Having been single for over a year now, and having lived alone for the majority of that time, I feel as though it’s time I came clean with the thing that no single person would ever admit out loud: Being single is like being perpetually drunk.
“Wait, wait, wait,” you may be saying. “But Carrie Bradshaw made being single look so glamorous!”
Yeah, well, not everyone lives in NYC and can afford Manolo Blahniks on a writer’s salary. (Seriously, I know it’s been ironed out several times, but it still pisses me off—you’re perpetuating a lie, Carrie!)
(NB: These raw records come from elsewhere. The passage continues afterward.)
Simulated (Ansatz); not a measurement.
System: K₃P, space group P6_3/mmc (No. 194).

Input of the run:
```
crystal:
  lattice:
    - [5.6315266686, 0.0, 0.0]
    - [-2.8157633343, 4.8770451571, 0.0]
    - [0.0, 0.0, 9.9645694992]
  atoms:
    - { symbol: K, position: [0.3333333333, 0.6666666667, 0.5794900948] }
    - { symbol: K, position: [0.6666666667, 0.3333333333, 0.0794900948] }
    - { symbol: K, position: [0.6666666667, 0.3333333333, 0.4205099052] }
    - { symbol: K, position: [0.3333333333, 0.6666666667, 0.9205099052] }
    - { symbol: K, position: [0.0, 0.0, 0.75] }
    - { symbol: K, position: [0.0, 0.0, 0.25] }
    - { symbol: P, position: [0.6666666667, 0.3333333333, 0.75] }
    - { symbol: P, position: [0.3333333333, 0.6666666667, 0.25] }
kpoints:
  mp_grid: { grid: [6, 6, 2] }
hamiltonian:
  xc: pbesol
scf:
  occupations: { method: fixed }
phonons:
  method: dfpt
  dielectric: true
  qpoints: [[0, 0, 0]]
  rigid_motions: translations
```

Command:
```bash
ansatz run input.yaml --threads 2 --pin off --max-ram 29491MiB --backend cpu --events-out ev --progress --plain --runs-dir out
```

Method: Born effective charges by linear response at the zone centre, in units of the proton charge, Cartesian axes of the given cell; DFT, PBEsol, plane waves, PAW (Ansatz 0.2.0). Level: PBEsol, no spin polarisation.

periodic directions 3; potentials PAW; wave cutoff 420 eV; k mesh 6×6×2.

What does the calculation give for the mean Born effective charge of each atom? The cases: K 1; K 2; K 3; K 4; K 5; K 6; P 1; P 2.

Here are the four ways that being single is essentially like being perpetually drunk:
1. You talk to yourself.
“Ugghhh, why did you drink so much? You need a pizza—yep yep yep—heh heh, oh boy!” I mean, personal conversations like this with yourself are not unusual after six whiskeys. But sober? After a recent shopping outing with a friend, I picked up a shirt that caught my eye and started eyeing its price tag. “Hmmm, $59.99 isn’t so bad if I put it on my credit card. Could wear it for casual things and also to the office…no, no no, oatmeal is not your color, it washes you out and you don’t need another long-sleeved tee. You’re right, OK, putting it back.” I didn’t think anything of it until I looked back at my friend, who had just heard me voicing my inner dialogue out loud.
2. You spend all your money.
Why is it that when you’re drunk, the world becomes a giant Monopoly game? “Take my money!” I say, “It’s not real!!” Then you wake up on Sunday and mourn the dollars you’ll never see again.
After getting out of a long-term relationship, I hear a lot of people being relieved about not having to spend money on a significant other anymore. Having to pay for holidays, birthdays, their family members, and everything in between evaporates, since the only person you have to take care of now is yourself. But now you have all of this free time. If you’re not spending money, you’re probably just burrito-ing yourself in bed watching Ink Master Season 2 on Netflix. And nobody wants to be that person ALL of the time. So you fling all of your money away on ACTIVITIES!
Art Museums. Books. Crafts. Dinners. Dates. Bars. Subscriptions—ALL OF THE SUBSCRIPTIONS. Money’s not real, right?
3. You eat…eat…EAT.
“Drunk munchies” is a real thing. And it takes no prisoners. The more unhealthy, the better. Pizza, fries, pizza fries, grilled cheese, soda, tacos, quesadillas. If there is a carb and melted cheese involved, there is very little more that you can do to make a drunkard’s dreams come true.
But drunk people are not above creating an exotic smorgasbord of things that you randomly find around your living space. I don’t know about y’all, but if I’m bored, then I’m eating. In my little tiny apartment, I have one refrigerator and one set of cabinets. And they are always fully stocked with cheese, cookies, pretzels, chips, crackers, cereal, milk, bread, peanut butter, apples, nuts, dried fruit, all kinds of vinegar, assorted kinds of cooking oils, and every condiment known to man. With this cupboard of wonders, on any given day I can delude myself into thinking that “I didn’t eat that much—I didn’t even have a full meal today!” And then I can stop, regroup, and chow through the list of things I ate while watching Jumanji for the 90th time. Apple with peanut butter, two ginger snaps, two Oreos, half a bowl of cereal, half a peanut-butter sandwich, a Popsicle, carrots, a hard-boiled egg, and a handful of almonds. Normal.
4. You are, in fact, quite drunk much of the time.
While activities are super fun, as is eating yourself out of house and home while you talk to yourself, you may find it hard to round up a bunch of friends for any activities that don’t involve drinking. Group texts that inquire, “Does anyone want to catch the lecture at 6:30 about German print-making?” may not yield quite the response that “TGIF LET’S GET WASTED!!” does.
Additionally, you’re probably going to be going on some dates because you don’t want to be the crazy cheese-eating lady that talks to herself all the time. And dates are super awkward, especially when arranged through sites such as Tinder or OkCupid. So you’re going to need a stiff drink to make that person think that you are a regular girl who does things like going to the gym, getting her brows waxed, and buying organic…when you’re really the girl who binges on three different kinds of cookies, laughs at her own jokes, and stays in doing 1,000-piece puzzles way more than is considered healthy.
So booze it up, single ladies, because odds are that no one can tell when you’re sober anyway.